J.V. answers from Kokomo on April 20, 2008
I have the same problem with my 2 1/2 year old. I just have been telling him that playing outside is a privledge. If he wants to continue to go out, he has to come in when Mommy says it's time. If we still throw a holy fit, then I resort to time out and talk it over after he's had a chance to cry it out a bit. Hope this helps. Good Luck!!
M.L. answers from Cleveland on April 19, 2008
My son is almost 2 and he does the same thing. I warn him that it is almost time to go in. And then I let him know it is time to go in. Now he asks why and I tell him, then I let him know that we can play outside tomorrow if he is good. Since I explain lots of things to him he seem to be understanding and not throwing fits anymore. It did take a couple of days for it to sink in. Good luck.
J.D. answers from Columbus on April 18, 2008
Jenny's advice is good, that is what we do. Except we do tell them '5 more min' then '3 more min' then '1 more min' and finally (at about 30 sec) 'only one more slide/circle on the trike, etc.' It works for us, and then they at least get the idea that time's almost up.

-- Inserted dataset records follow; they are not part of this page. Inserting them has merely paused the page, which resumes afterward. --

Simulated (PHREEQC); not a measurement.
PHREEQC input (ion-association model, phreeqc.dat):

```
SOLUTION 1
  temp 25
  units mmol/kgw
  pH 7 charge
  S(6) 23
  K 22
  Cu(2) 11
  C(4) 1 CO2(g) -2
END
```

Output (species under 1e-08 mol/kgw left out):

J.B. answers from Dayton on April 18, 2008
My daughter is 26 months and I have the same problem. It is almost easier to not let her go outside at all because it is a huge meltdown when its time to come in. I have 3 kids and a husband so I have TONS of stuff to do in the house at all times. I even take her out for a few hours and it just is never enough for her. I really cannot reason with her yet by saying things like if mommy finishes the dishes we will go out for a half hour. She just doesn't undestand. If you get any helpful advice please let me know!
J.S. answers from Terre Haute on April 19, 2008
Our 26 1/2 month old daughter has done the same thing. Lately it hasn't been so bad. We have ignored her tantrums when we have to come inside, but than we try to find INDOOR activites for her to do. Like we have tons of books to offer, coloring, writing a story about going outside, even though she don't know the complete concept. We will go over and start playing with her blocks or we even play ring around the rosie / hide n seek (another way of peekaboo), water tub with some water toys on the kitchen floor or a tiled floor, so the carpet don't get ruined. Sometimes we even put in a good movie for her. Sometimes we just grab a snack and sit and visit with each other for a bit. We also have pets, so that too helps, because we'll say we got to go in and feed the puppies and kitties. Also, we got to check on our fishes. Or we even have a little dance off coming in the house. She enjoys it and never is bored. I know she hates coming in, but I know there are times that she just needs to come in and get ready to settle down. All this works for us. Never had any problems and coming in has been a lot easier lately too. We also talk to her and tell her what we are doing. Good Luck!